ICOMP welcomes today’s news that the European Commission has demanded that Google propose remedies within the next few weeks following a lengthy investigation into well documented allegations that the Internet giant is violating competition law.
Google faced a series of serious and complex complaints by entities across the economy, such as the Association of German Magazine Publishers (VDZ), Ciao, eJustice.fr, the Federation of German Newspaper Publishers (BDZV), Foundem, Microsoft and Twenga.
Commenting on the announcement David Wood, Counsel, ICOMP, said:
“In principle, news that Google has been instructed to propose remedies is welcome. This implies that the Commission has found that Google’s behaviour constituted an abuse of its dominant position in the online search market.
For a number of years we have voiced our concerns that Google’s conduct violates European competition law. Google’s behaviour has caused significant harm to numerous businesses across the online ecosystem stifling innovation, competition and to the ultimate detriment of consumers and the European economy.
It is vital that the terms of any agreed settlement include measures to quickly redress the harm caused to European businesses and consumers and are sufficiently robust to ensure that such harm is not repeated. We trust that this will prove to be the case and a competitive online market place will be restored.”
Should a settlement fail to impose stringent measures, Google is likely to continue abusing its 94% dominance of the European search market; heralding grave consequences for online competition, innovation and consumer choice.

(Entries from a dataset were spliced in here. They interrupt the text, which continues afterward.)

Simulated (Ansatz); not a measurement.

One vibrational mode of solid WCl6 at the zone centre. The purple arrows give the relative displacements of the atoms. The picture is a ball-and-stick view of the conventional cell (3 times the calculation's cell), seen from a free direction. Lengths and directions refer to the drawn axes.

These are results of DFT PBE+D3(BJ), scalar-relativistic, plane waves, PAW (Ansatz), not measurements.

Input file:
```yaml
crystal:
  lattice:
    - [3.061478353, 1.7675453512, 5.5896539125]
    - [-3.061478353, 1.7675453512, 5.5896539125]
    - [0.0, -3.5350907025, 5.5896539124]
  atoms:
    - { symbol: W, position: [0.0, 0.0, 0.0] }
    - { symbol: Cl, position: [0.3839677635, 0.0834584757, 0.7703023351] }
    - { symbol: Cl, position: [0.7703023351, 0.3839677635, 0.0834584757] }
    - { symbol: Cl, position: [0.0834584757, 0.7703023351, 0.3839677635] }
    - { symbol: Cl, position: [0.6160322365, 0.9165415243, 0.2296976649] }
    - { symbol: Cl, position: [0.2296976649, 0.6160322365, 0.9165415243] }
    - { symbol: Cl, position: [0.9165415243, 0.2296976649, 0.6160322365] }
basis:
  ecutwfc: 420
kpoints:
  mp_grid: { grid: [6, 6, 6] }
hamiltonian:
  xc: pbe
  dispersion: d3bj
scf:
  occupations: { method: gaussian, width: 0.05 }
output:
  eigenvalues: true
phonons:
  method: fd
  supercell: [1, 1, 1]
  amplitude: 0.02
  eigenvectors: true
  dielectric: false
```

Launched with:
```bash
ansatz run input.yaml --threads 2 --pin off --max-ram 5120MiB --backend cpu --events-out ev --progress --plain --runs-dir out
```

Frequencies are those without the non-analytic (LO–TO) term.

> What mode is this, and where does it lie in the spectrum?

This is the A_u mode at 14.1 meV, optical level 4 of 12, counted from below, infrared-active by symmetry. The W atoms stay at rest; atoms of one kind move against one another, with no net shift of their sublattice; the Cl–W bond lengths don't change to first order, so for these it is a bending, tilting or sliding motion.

Furthermore, Google has a track record of frustrating official investigations and many third parties have had unhappy experiences when entering into negotiations. Complainants and other stakeholders will continue to urge that their concerns are taken into account.
Regulators across the globe scrutinizing Google’s behaviour must observe these negotiations and any final settlement closely with a view to ensuring adequate measures are implemented to further protect healthy online competition.